Indexing two-byte text

Mark Schrimsher (mschrimsher@twics.com)
Fri, 8 Dec 1995 16:51:06 +0900


francis@cactus.slab.ntt.jp (Paul Francis) wrote:

>Our Japanese "publisher" code will be made publicly
>available after 1) it is in decent shape, and 2) we
>get approval from management to release it (don't
>worry, we *WILL* get approval, one way or another :-).
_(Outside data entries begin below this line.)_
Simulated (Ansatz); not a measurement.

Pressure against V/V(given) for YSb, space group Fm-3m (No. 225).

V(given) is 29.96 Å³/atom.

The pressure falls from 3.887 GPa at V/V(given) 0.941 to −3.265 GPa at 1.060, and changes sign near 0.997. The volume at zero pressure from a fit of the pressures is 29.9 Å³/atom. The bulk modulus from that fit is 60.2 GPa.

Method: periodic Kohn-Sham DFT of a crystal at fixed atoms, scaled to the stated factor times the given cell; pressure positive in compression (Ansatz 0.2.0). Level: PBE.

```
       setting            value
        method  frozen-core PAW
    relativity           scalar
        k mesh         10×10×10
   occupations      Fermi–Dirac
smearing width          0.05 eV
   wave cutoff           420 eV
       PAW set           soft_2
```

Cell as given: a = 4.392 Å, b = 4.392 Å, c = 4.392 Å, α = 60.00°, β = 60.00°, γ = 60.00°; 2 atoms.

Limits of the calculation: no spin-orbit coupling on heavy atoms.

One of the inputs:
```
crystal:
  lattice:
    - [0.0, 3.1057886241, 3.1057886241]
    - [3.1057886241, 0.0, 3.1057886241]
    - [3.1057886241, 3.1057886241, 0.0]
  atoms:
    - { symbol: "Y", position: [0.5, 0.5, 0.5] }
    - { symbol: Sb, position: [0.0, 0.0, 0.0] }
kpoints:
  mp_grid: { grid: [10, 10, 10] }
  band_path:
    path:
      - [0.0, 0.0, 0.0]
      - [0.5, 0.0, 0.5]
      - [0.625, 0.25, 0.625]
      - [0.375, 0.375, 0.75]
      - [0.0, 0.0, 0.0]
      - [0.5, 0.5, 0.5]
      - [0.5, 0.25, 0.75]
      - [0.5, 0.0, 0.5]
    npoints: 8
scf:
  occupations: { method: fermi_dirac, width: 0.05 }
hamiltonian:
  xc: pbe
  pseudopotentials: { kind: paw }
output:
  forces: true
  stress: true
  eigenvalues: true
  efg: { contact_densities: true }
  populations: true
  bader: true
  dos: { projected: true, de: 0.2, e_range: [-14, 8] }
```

You may get approval, but I assume that it couldn't be freely used for
commercial purposes?

>As for stemming. After making a weak attempt at finding
>out what other people are doing, we couldn't find
>anything about Japanese stemming. I think this may be
>because, since a dictionary is necessary simply to
>parse out the individual words, algorithmic stemming
>isn't really necessary. The stems are already in the
>dictionary.

>I wanted to minimize dependence on a dictionary, though,
>so we put our heads together and decided that effective
>stemming for Japanese simply requires removing any kana
>that appears after a kanji in a single "term". In other
>words, the kanji is the stem, in all cases. If the term
>has no kanji, then we don't stem at all.
>
>Though surely this simple algorithm must break for some
>cases, in our limited experience so far, we haven't found
>any problems.

I don't think perfection is necessary here anyway to produce a useful
system. But couldn't you just swap out the dictionary for a better
dictionary? I just got a copy of juman, though, and although I just glanced
at the files, it seemed like the dictionary was broken up by parts of
speech. But most new coinages in a language tend to be nouns I would think.
This could be a business opportunity for someone--just like software
companies in the U.S. buy their spell checkers from specialized companies,
someone could develop and market a morphological root dictionary for
Japanese.

>As for JUMAN's term isolation ability, it suffers from a
>small dictionary. For example "intaanetto" (in romaji,
>"internet" in English) is broken into "intaa" and "netto",
>because JUMAN doesn't have "intaanetto" in its dictionary.
>I believe we'll be able to fix most of these by doing
>simple phrase detection. That is, if we see that "intaa"
>is always or very often followed by "netto", we can assume
>that they constitute a single phrase (or, in the no-white-space
>case, a single term). We will implement phrase detection
>next, and expect to have it by late January.

Ha! A programmer's solution. It seems like just upping the dictionary is
more straightforward. ;-)

>ps. By the way, our Japanese publisher will be a single
>component of a multi-lingual publisher that will have
>language detection built in. We are doing Japanese and
>English, but expect to add others as they are done.

I'm not sure what you mean by a "publisher"--I'm not sure what this does.
Is this different from Ingrid?

--Mark